AutoDeploy and VXLAN

UPDATE!!: So another awesome engineer that i work with has found a solution to this.

“as long as you let VSM create the vmknic the first time, and then preserve that MAC address (in the answer file of the Host-Profile), you’re good.  (Assuming you’ve added the vxlan vib to your
image)”  He also mentions “I think one of the keys is to make sure VSM is showing the correct IP in Datacenters->Network Virtualization->Preparation->Connectivity BEFORE attempting host reboots.”

Thank you Jason

Original Post:

So working with the same technician that found the UCS and PXE bug, he found another one this time relating to VXLAN and Auto-Deploy. (Thanks Zach & Eric)

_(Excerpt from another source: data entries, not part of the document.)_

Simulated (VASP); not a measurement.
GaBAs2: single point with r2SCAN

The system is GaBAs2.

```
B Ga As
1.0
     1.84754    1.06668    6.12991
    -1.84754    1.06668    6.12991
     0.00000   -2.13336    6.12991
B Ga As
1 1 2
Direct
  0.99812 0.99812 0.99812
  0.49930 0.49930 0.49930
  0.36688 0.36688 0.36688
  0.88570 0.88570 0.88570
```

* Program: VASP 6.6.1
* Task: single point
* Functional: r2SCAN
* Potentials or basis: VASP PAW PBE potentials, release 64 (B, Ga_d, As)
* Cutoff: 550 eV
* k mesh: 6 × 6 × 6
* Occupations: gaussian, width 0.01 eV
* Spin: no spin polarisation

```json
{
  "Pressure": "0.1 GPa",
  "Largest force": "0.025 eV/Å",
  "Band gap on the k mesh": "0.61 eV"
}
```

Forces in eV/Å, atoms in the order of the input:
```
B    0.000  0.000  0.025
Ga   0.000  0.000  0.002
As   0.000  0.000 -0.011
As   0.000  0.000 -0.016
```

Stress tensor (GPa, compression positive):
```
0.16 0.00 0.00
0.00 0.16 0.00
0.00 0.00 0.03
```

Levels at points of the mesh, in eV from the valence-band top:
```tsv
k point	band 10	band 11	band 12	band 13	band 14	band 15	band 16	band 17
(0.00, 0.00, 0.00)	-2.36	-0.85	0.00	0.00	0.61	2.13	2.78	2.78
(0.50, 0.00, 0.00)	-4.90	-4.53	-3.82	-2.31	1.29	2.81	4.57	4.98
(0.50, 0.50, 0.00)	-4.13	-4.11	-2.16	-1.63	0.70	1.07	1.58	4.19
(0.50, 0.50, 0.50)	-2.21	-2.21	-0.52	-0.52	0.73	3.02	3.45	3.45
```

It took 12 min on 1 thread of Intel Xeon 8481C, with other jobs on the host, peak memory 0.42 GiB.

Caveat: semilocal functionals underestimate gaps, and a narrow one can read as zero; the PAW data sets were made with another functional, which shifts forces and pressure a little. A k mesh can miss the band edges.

First, a little background.

The customer is doing a full-scale vCloud Enterprise Suite deployment.  They wanted to utilize VXLAN and fully stateless hosts.

So normally when the cluster gets prepared, vShield Manager (now called vCloud Networking and Security. I’m sure the name will change tomorrow) creates a vmknic on the hosts that is used for the VXLAN transportation.

Now we have Auto-Deploy which muddies everything up…. The process  that should occur is this;

First boot a new host and configure it as needed.  Then prepare the cluster through vSM/VCNS.  This adds a vmknic to the host for the VXLAN transport.  Then you create a host profile from it.  Then as you add more hosts you update their answer file for those hosts.  Then reboot and all is happy…

Well here is the rub, upon reboot the vSM/VCNS prep happens before the host-profile is applied.  So when the host-profile gets applied the, just created, vmknic is removed and re-added. Sadly, there is no way to just add the IP address to this vmknic through the host-profile, it’s an all or nothing affair.  What sucks is when doing the Host-Profile remediation the vmknic isn’t just modified, it’s actually deleted and re-created with the appropriate settings.  I’m sure this is to simplify code.  Anyway, now this new vmknic is created with the correct settings, but vSM/VCNS doesn’t know about it because some identifier has changed….doh!!

There is currently no fix for this Order of Operations issue…  This will be fixed when VCNS gets updated to 5.5 though.  So for now it’s VXLAN or Auto-Deploy.